World Bank shareholders supported capital increases that will provide $US5.1 billion ($5.5 billion) in cash and enhance China’s clout at the agency created after World War II to eradicate poverty.
The 186 member countries yesterday agreed to provide $US3.5 billion to the bank’s unit that lends to governments, the first general increase in 22 years. Another $US1.6 billion from developing nations will boost their voting powers, enabling China to leapfrog countries such as Germany and the UK to become the third-largest shareholder behind the US and Japan.

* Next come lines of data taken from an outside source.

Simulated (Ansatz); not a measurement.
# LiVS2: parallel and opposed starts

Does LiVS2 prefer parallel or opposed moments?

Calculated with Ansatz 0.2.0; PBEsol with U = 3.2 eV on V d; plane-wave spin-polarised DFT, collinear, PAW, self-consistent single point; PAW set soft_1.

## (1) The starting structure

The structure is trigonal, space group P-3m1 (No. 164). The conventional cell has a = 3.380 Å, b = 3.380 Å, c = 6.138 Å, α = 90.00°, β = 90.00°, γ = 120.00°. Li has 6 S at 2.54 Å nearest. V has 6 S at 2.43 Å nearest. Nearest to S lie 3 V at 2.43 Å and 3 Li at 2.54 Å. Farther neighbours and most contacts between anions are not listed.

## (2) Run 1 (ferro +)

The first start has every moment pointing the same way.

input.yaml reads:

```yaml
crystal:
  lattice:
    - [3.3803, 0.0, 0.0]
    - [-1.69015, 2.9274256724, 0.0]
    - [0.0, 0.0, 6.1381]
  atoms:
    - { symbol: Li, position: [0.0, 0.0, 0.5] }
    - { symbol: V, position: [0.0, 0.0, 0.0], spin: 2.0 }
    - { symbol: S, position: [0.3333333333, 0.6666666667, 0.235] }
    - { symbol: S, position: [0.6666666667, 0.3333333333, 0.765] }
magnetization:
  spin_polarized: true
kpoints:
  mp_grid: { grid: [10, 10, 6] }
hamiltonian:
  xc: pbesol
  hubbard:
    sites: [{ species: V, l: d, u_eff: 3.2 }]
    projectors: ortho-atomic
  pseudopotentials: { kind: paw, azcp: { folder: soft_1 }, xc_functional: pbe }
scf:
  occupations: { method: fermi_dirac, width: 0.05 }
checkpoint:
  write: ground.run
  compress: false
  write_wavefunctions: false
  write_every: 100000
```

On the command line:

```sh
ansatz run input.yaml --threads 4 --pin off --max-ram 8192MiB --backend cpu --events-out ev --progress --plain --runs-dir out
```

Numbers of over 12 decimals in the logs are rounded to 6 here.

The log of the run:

“This package is a first for the bank – never has it attempted to change voting power while also asking for a general capital increase to boost resources,” President Robert Zoellick told reporters in Washington yesterday. “The additional capital means we will be able to continue playing the role that is demanded of us.”
Zoellick, 56, traveled from Tokyo to Paris in the past six months to convince shareholders his institution needed capital after stepping up aid during the financial crisis. He warned that without a pledge of support, the bank would have to reduce loans this year for projects such as road building and education.
The risk of having to cut back lending no longer exists, he said yesterday.
“This capital increase is certainly an important achievement for Zoellick, and he has fought very hard,” Domenico Lombardi, a senior fellow at the Brookings Institution, and a former executive board member at the World Bank, said in an interview April 24.
Shareholders endorsed a proposed new strategy, which the bank said will strengthen efficiency and accountability. Creating “opportunities for growth in sectors such as agriculture and infrastructure” is part of the plan, it said in a statement.
A group of environmental and poverty-fighting organizations such as Africa Action and Friends of the Earth in a press release last week said they didn’t support the capital increase because of the bank’s “continued financing of dirty energy projects.”
Zoellick, in yesterday’s press conference, put forward environmentally friendly actions taken by the bank, such as climate-investment funds.
“We will move people towards low-carbon growth, but we will also help build support for the climate-change negotiations,” he said. “The poor need energy to grow, and many countries in Sub-Saharan Africa only have 7 to 10 percent of their public with electricity.”
The $US5.1 billion for the International Bank for Reconstruction and Development, which lends to governments, is the paid-in part of a total $US86.2 billion capital increase. The difference between the two is callable capital, or money countries would have to disburse if the institution were in danger of defaulting.
The bank’s private investment arm, the International Finance Corp., for which the bank initially saw a need for as much as $US2.4 billion, will get a cash injection of $US200 million as part of the shift in voting rights.
The increase in developing countries’ clout was agreed by Group of 20 leaders at a meeting in Pittsburgh last year. Their voting power will rise by 3.1 percent at the IBRD unit and 6.1 percent at the IFC, the bank said.
China’s voting rights at the IBRD will increase to 4.42 percent from 2.77 percent. Korea’s will rise to 1.57 percent from 0.99 percent. Among those with a falling share are France and the U.K, both going to 3.75 percent from 4.17 percent.
“It looks like we’ll have a more representative World Bank, with countries like China being given a bigger say, but poor countries are still effectively shut out,” Elizabeth Stuart, a spokeswoman for aid organization Oxfam International, said in a statement.
Of 47 countries in sub-Saharan Africa, only Sudan gained in voting rights, and more than a third lost some, according to Oxfam.
Payments for the capital increase still have to be approved by countries’ parliaments. Zoellick said he has found initial support among US lawmakers, while acknowledging the process won’t be easy.
“There’s going to be a battle in Congress over the general capital increase,” said Beatrice Edwards, the International program director at the Government Accountability Project, a Washington-based watchdog group, pointing to a report by the staff of US Senator Richard Lugar of Indiana, the top Republican at the Foreign Relations Committee.
“Any new capital increase should be approved only after the relevant institution has formally agreed to a reform agenda and begun to implement it,” said the report, which called for changes at international financial institutions.